The Solicitor-General

thought that a question involving not only the lives of many individuals, but the rights and properties of all his Majesty's subjects, ought to be considered with the most deliberate attention. His hon. and learned friend might have alluded to him, when he adverted to those who were friendly to existing systems, and adverse to innovations. He was ready to admit, that he was attached to the existing system of law, and extremely jealous in his views of any new theories. Whether the doctrines were derived from Smith, or from Paley, he was not disposed to give up practical benefits for plausible advantages. He considered the proposition as calculated not for its particular object, but to cast discredit and odium on the whole body of the criminal law. The argument of his hon. and learned friend went to cut up by the root all discretion in the judges, because it went to confine that discretion within certain limits, at the same time that it professed to extend the discretion of the jury.

Mr. W. Smith

did not think any large portion of the hon. and learned gent.'s speech relevant to the question. He contended, that his hon. and learned friend, so far from trusting to theory, had confined his statements and reasonings to facts; and that what the hon. and learned member had attributed to theory was only an inference from facts. His hon. friend had never had an idea of giving way to wild, extravagant, and visionary schemes of theoretical perfection, in the motion he had made, but had founded both his reasoning and proposition on the evidence of facts. The whole foundation of the mo- tion of his hon. and learned friend, rested upon the inconvenience of the present practice. He did not mean to make any charge against the learned gent. (the Solicitor General) but he was of opinion, that the whole of his argument went against any amelioration whatever.

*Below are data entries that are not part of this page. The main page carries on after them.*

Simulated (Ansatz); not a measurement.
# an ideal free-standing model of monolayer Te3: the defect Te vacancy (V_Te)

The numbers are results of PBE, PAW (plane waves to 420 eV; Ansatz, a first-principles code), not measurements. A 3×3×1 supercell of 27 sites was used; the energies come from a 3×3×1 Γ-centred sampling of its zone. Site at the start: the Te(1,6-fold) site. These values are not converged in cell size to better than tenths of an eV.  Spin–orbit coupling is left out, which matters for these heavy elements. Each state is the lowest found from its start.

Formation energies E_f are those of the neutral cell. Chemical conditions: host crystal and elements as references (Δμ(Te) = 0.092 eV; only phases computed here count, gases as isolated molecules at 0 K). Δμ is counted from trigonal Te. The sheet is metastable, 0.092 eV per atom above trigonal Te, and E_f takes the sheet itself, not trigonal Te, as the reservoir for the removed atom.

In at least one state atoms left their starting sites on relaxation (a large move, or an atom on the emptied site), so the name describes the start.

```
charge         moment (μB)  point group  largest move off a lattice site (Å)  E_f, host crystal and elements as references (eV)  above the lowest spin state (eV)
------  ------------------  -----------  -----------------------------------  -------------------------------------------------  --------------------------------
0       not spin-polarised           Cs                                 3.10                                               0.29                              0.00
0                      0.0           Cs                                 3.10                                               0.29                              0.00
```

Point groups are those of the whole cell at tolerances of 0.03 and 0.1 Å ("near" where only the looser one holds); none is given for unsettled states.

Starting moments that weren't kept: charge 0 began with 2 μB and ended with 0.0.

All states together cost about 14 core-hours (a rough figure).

The Chancellor of the Exchequer

defended the principles and arguments laid down by his hon. and learned friend (the Solicitor General.) He could not concur in the views of his hon. and learned friend the mover. If a discretion were to be left in any quarter, he did not know where it could, more safely be vested than with the judges. He admitted that what had been stated by his learned friend, formed a fair case for the consideration of the House. And, though he should not oppose the motion, he would not pledge himself in either way as to his future opinion upon the measure.

Sir S. Romilly

, in a brief reply in which he did not feel it necessary to touch upon any argument against his motion, complained of the misrepresentations of his sentiments which had proceeded from a right hon. gent. not then in his place,(Mr. Windham). He had never abused the doctrines of Dr. Paley, but on the contrary had stated, that the excellence of his works had given credit to, and caused mischievous effects to be produced by such errors as he had fallen into. The hon. and learned gent, then took notice of the various arguments urged against his motion, and stated that this was only one of the measures which he meant to bring forward for the improvement of the criminal law.

Lord G. Grenville

supported the motion.

The question was then put, and leave given to bring in the bill.